The Link, the Vista, and K-12

Twenty-five years of student housing generating students

by Joe Fitzgerald

History, arithmetic, evidence. Those are just some of the things that suggest a student housing glut is a major factor driving enrollment growth in Harrisonburg City Public Schools. They’re also some of the things City Council members can legally and politically ignore in making decisions about the city’s future.

Since Sunchase opened in 1999, every three bedrooms of housing targeting JMU students has generated one new K-12 HCPS student.

But JMU student housing doesn’t have people in that age range, and some of that housing is in the county, you say. Bear with me.

Start with this graph.

Line graph comparing the number of off-campus housing beds for JMU students and the HCPS census from 2005 to 2020.
*Source: HRHA housing studies, news sources
**Source: Harrisonburg City Public Schools

New off-campus JMU housing and growth in K-12 are roughly parallel except for the one blip. That blip came when a previous City Council changed zoning rules to make it harder to build new apartment complexes. But the change didn’t kick in for three years, and developers built while the building was good, adding more than 3,000 beds of student housing.

The sons and daughters of NOVA and New Jersey moved into the newer apartments built then and in the years since. Young families moved into the older housing, but not right away. The window for JMU housing to become family housing seems to be about four years.

For math nerds, the correlation between JMU housing growth and HCPS is a positive .88. For non-math people, that number doesn’t go any higher than 1. Think of it as two numbers that line up 88 percent of the time. And if you shift the two columns in the spreadsheet to allow for a four-year lag, the correlation is .97. That’s 97 out of 100.

Skeptics will tell you that correlation isn’t causation. That generally means that two numbers grow together or at the same rate because of some third factor. If anyone tells you, in this context, that correlation isn’t causation, ask them what that third factor is. I’ll wait.

One of those factors might be what other housing is built in town at the same time. Checking that number might tell you what percentage of new housing in Harrisonburg since the Great Recession is student housing. I haven’t computed that. Someone should.

Harrisonburg’s City Council in July approved a new student housing complex, The Vista, on Port Road, with a projected 119 apartments. If four bedrooms each, 476 rooms, that’s 158 new K-12 students if the trend continues. If City Council at its August 12 meeting approves the proposed Link complex downtown, anywhere from 424 to 750 new bedrooms of student housing will be added. That’s anywhere from 141 to 250 new K-12 students. The Vista and the Link add, low estimate, 299 to K-12, or, high estimate, 408. A little less than half of those students would be in the city’s elementary schools, already 200 students over capacity.

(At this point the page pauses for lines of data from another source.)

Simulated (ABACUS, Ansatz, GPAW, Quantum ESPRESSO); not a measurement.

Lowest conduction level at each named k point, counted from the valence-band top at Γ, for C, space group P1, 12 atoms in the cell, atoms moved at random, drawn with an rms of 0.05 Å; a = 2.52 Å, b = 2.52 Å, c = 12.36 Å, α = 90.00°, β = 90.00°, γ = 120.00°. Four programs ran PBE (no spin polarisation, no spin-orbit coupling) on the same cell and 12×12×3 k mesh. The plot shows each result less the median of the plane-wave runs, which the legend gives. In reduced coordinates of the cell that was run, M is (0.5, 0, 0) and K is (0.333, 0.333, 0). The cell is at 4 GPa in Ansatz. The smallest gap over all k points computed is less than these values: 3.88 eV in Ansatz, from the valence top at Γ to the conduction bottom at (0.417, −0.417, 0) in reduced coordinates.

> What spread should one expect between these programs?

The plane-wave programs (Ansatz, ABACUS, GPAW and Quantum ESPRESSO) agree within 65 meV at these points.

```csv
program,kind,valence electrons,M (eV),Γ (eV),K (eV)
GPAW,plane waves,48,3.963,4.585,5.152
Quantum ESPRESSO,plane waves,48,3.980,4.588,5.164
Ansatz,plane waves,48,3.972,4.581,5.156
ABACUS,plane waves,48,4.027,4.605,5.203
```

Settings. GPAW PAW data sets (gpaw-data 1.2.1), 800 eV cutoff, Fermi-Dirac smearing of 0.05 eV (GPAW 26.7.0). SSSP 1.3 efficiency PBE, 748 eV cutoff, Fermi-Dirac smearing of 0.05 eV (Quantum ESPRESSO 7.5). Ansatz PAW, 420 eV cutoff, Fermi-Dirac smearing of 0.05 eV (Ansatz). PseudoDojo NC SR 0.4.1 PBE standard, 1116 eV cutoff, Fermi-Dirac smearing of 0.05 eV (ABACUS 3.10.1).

City Council and the city’s Planning and Community Development Department have not taken this into account in approving student housing. Instead they depend on a recent Weldon Cooper Center so deeply flawed as to be a C+, at best, in a first-year statistics class. Not saying I’m smarter than Weldon Cooper’s statisticians, but I know Harrisonburg better than they do. Their study of housing and student generation said the impact of people moving into older housing was “important to consider” but then they didn’t consider it.

The WC study further missed the point by noting that most of the new students in the city in the past 15 years or so didn’t live in the newer housing. They ignored, missed, dismissed, or didn’t understand that new housing generates students in the older housing. The attorney/salesman for The Link says it should be compared to Urban Exchange for the number of K-12 students living there. He’s wrong. It should be compared to Copper Beech for how many more K-12 students there are four years later.

The 3-to-1 ratio of bedrooms to K-12 is very rough. The actual number, based on my own spreadsheets, is 2.88-to-1. But that second number is a reminder not to try being too precise with a rough estimate. If you factor in other new housing, or other demographic factors, the number might be 2.5 or 4. Those two lines on the graph will still line up. History, arithmetic, and evidence say they will. Weldon Cooper and Community Development not acknowledging it won’t change that conclusion. Off-campus housing for JMU students generates new K-12 students in HCPS, and somebody has to pay for that. We’re 10-15 years from having to build a new elementary school. We should put that off as long as we can.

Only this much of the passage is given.